That's what she said!  Wait... wot?

Havok:
Saint's got it right - optical media is too volatile. Best to keep your data on multiple devices in multiple places. I'm a little skeptical on how long jump drives would hold their data however. I personally have two mirrored 1TB drives where all my pictures and crap resides.

RTS - sent you a PM...

saint:
Do you have those elsewhere as well Havok? Mirror will protect you from a drive failure, but not something happening to the volume or disaster in that machine, house fire, etc...

I'm uncertain as to the longevity of jump drives myself. Eggs in multiple baskets for sure!

Havok:
That's the thing - I have them both in my home office. They're external for easy access, but you're right - I probably should periodically grab an image of the drive and store it offsite in case of home disaster. I like the idea of "borrowing" space on my work computer, I think I'll be using that hard drive on my laptop a little more fully now...

 ;)

MonMotha:
Was the drive on when it fell?  If so, it's probably toast.  If not, it probably survived, but the little board that's hooked up to it to do the USB or whatever side of things may have gotten loose or damaged.  If it's doing a "click", "click", "click" thing with a regular interval after spinning up, then it's almost certainly gone beyond any recovery you can attempt.  Generally that means that the firmware can't find its position for the armature.  Cause is usually a "head crash" or a bad position/limit sensor.

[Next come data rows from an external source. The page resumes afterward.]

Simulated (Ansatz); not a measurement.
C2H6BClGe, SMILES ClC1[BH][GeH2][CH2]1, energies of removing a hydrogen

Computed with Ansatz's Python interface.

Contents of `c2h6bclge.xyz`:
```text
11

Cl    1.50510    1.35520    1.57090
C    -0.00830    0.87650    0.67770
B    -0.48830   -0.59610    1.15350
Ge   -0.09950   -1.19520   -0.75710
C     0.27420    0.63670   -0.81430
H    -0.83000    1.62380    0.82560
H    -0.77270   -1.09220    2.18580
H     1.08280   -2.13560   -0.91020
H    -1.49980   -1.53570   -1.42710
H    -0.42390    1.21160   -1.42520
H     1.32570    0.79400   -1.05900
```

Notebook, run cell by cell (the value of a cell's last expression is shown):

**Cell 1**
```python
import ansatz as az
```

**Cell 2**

The thing to do is yank the drive out of the enclosure and hook it up to a PC directly.  If it at least shows up in the BIOS as present, you've got a good start.  You can then attempt various recovery methods on it such as spinrite.  Even just using a Linux live CD can sometimes let you see things Windows/DOS will choke on.  Probably a good idea to keep everything mounted read-only if you do get any access, just in case.  If you do get access, you may want to image the drive to another drive or file then attempt more complicated recovery "offline".

If you can't get any of that to work, you have a couple last ditch options.  These options are mutually exclusive since the cheap option tends to destroy the drive entirely if it doesn't work, rendering the expensive option impossible.

As a cheap option, you can chuck the drive in a freezer overnight then attempt software based recovery methods again.  Sometimes the temperature change is enough to let the drive find all its alignment stuff and work *for a while*.  If it does work, copy off everything you can as fast as you can.  You generally only get one shot.  Only do this if the data is not worth spending the money for professional hardware recovery.

As an expensive but more reliable option, call up OnTrack or a similar company.  If there's data to be recovered from that drive, they'll get it.  Expect a bill in the upper 3 to mid 4 figures.  Some complicated recovery processes may even hit lower 5 figures.  Don't attempt to freeze the drive then send it to OnTrack when that doesn't work.  That generally just costs you more money or results in them being unable to recover anything.

Whatever you do, do NOT attempt to open the drive.  That will generally just kill it.  Tolerances on hard drives are so tight that a speck of dust can destroy them.